Writing in Hugh Hewitt’s page, Dean Barnett covers the bases. He says this of the Administration:

I’ve admired this president for a long time, but I’ve reached a point where I’ve had it up to here (my hand is at my forehead) with this administration’s chronic obtuseness and arrogance. The top priority right now for the administration should be the war. And yet the president spent what little political capital he had trying to shove this atrocious immigration bill down the country’s throat. This whole gambit was the logical equivalent of Abraham Lincoln in February of 1864 seeking out the non-war related issue that would most effectively divide his base and then relentlessly championing that issue. That would have been dumb, right? And yet that’s exactly what President Bush did.

 

President Bush is going to need a united base come September if he wants to stay the course in Iraq. Given that consideration, calling 90% of that base bigots probably wasn’t a very good idea. Fickle, weak-kneed and misguided Republican senators like Dick Lugar are already preemptively declaring defeat.

 

Will the Republican base forgive the administration for its actions surrounding this bill? My guess is no. We’re moving on to finding another leader for the party, and in 7 months or so we’ll have one. In the meantime, thanks to this idiotic gambit, there’s a power vacuum right now in the White House.

 

Maybe the base can fill that vacuum. The only good news is that the past political fortnight showed that the Republican base, when enthusiastic, can have a dramatically positive effect on Republican politicians. If the base demands victory in Iraq as loudly as it demanded defeat for this immigration bill, the Republicans in congress will once again listen.
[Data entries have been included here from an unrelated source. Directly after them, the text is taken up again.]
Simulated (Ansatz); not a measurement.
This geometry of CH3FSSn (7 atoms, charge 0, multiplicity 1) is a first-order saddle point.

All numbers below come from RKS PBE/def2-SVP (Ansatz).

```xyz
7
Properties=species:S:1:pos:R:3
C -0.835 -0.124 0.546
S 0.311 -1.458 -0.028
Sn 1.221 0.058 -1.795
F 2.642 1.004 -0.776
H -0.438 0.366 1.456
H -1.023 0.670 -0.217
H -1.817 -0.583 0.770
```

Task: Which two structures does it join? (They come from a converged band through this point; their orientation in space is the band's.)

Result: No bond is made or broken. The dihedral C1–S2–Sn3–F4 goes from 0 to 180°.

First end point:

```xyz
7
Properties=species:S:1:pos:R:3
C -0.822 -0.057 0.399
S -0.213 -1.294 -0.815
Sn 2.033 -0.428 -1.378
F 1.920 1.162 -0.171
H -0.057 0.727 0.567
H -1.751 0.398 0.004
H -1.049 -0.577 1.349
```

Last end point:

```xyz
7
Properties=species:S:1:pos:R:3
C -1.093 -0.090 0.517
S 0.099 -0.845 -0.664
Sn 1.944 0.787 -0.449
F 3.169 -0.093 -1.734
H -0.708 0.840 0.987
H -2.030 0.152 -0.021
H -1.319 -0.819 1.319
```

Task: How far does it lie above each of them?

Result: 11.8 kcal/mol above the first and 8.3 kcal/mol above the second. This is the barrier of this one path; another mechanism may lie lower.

And then he supports what I said yesterday that it was a victory for conservative base voters:

Yes, it sounds trite, but your voice was heard. Remember, the original aim of this bill’s authors was to have it enshrined as law in a mere 48 hours. You raised such a fuss that that became impossible. But the bill’s supporters were undeterred and remained the clear majority in the Senate.

 

Truly, I don’t think a single Senator changed his mind on the underlying merits of the bill. Those that changed their votes did so because they heard from their constituents. So what’s the takeaway? Your voice counts.  In a democracy, that’s a very fine thing.

He’s not so kind to John McCain, Lindsey Graham and Trent Lott. But he points out that there wwere some heroes among republicans just the same.

Lest we find ourselves lost in a throw-the-bums-out mentality, let’s take a moment to recognize the Republican Senators and Congressmen who led the fight to beat back this wildebeest of a bill. I had Pete Hoekstra on the show last night; Rep. Hoekstra isn’t known as a ball of fire, but he was passionate last night. He was great. He fought against the tide and he wasn’t alone.

 

Jim DeMint has been a stalwart on this since day one. Same goes for Sessions, Cornyn and Inhofe. David Vitter went mano-a-mano with Harry Reid. John Shadegg showed what real House leadership would look like. Someday we’ll have a Speaker Shadegg, and that will be a fine thing indeed. If I left any of the politician good guys out of this brief list (and I’m sure I did), my apologies.

Writing in this morning’s Washington Times, Stephen Dinan points out something similar:

The immigration-reform bill was supposed to be a defining moment for the old guard.

Sen. Edward M. Kennedy could establish a new civil rights legacy to rival his brothers’; Sen. John McCain could show leadership and accomplishment by standing up to his party’s base; and President Bush could secure a major domestic achievement for his second term.

Instead, the young guns — a small, wily group of junior Republican senators, most of them with less than a full term in the upper chamber — sent the bill into a tailspin, tying Democratic leaders into legislative knots and earning enough opposition among senators to block the Senate bill, culminating in yesterday’s vote to kill the measure.

It may well be that many of the same voters whom gave support to the senators who were behind the bill’s defeat are supporter’s of the Iraq War. They likely don’t personalize the issue as the MSM would have you believe and will support the President on the war.  They just disagreed with him on this bill.